Leaving the election-night "celebration," Allison remembers encountering George W. Bush in the parking lot, urinating on a car, and hearing later about how he'd yelled obscenities at police officers that night.
For the 1972 Christmas holiday, the Allisons met up with the Bushes on vacation in Hobe Sound, Fla. Tension was still evident between Bush and his parents. Linda was a passenger in a car driven by Barbara Bush as they headed to lunch at the local beach club. Bush, who was 26 years old, got on a bicycle and rode in front of the car in a slow, serpentine manner, forcing his mother to crawl along. "He rode so slowly that he kept having to put his foot down to get his balance, and he kept in a weaving pattern so we couldn't get past," Allison recalled. "He was obviously furious with his mother about something, and she was furious at him, too."
About George W. Bush's disputed sojourn in Alabama, she asks simply: "Can we all be lying?"
-Mary Jacoby
In a July interview, Linda Allison, the widow of Jimmy Allison, the Alabama campaign manager and a close friend of Bush's father, revealed to me for the first time that Bush had come to Alabama not because the job had appeal or because his presence was required but because he needed to get out of Texas. "Well, you have to know Georgie," Allison said. "He really was a totally irresponsible person. Big George [George H.W. Bush] called Jimmy, and said, he's killing us in Houston, take him down there and let him work on that campaign.... The tenor of that was, Georgie is in and out of trouble seven days a week down here, and would you take him up there with you."

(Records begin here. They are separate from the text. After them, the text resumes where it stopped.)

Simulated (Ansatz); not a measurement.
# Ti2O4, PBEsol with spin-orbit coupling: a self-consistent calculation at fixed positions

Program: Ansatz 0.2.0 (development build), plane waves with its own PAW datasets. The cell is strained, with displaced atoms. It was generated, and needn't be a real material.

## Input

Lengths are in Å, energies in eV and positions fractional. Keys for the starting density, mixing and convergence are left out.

Allison said that the younger Bush's drinking problem was apparent. She also said that her husband, a circumspect man who did not gossip and held his cards closely, indicated to her that some use of drugs was involved. "I had the impression that he knew that Georgie was using pot, certainly, and perhaps cocaine," she said.
- Russ Baker
- C. Murphy Archibald: nephew of Red Blount and Vietnam veteran
When questioned, Bush would not even talk about the Guard. "I had been told that George was a lieutenant in the National Guard," says C. Murphy Archibald, a nephew by marriage of Winton Blount, who was working on his uncle's campaign. "I had been a lieutenant in the Army, served fifteen months in Vietnam, and I tried to talk to Bush about the Guard, but he wouldn't talk about it. At that point, Vietnam was constantly being discussed, but George just changed the subject."
Bush regularly didn't show until noon or later, and then would leave four or five hours after that. He'd spend most of those few hours in his office with the door closed. When he did talk to the staff - and he made the rounds each day as soon as he came in before he locked himself away - his conversation was often disconcerting. "I found it so strange that in that position - in a United States Senate campaign - this guy who was twenty-six years old would come in and good-naturedly talk about how plastered he had gotten the night before. It was usually in the context of saying, 'I'm sorry to be coming in so late, but last night I really knocked them back.' He was very comfortable about talking about how drunk he got."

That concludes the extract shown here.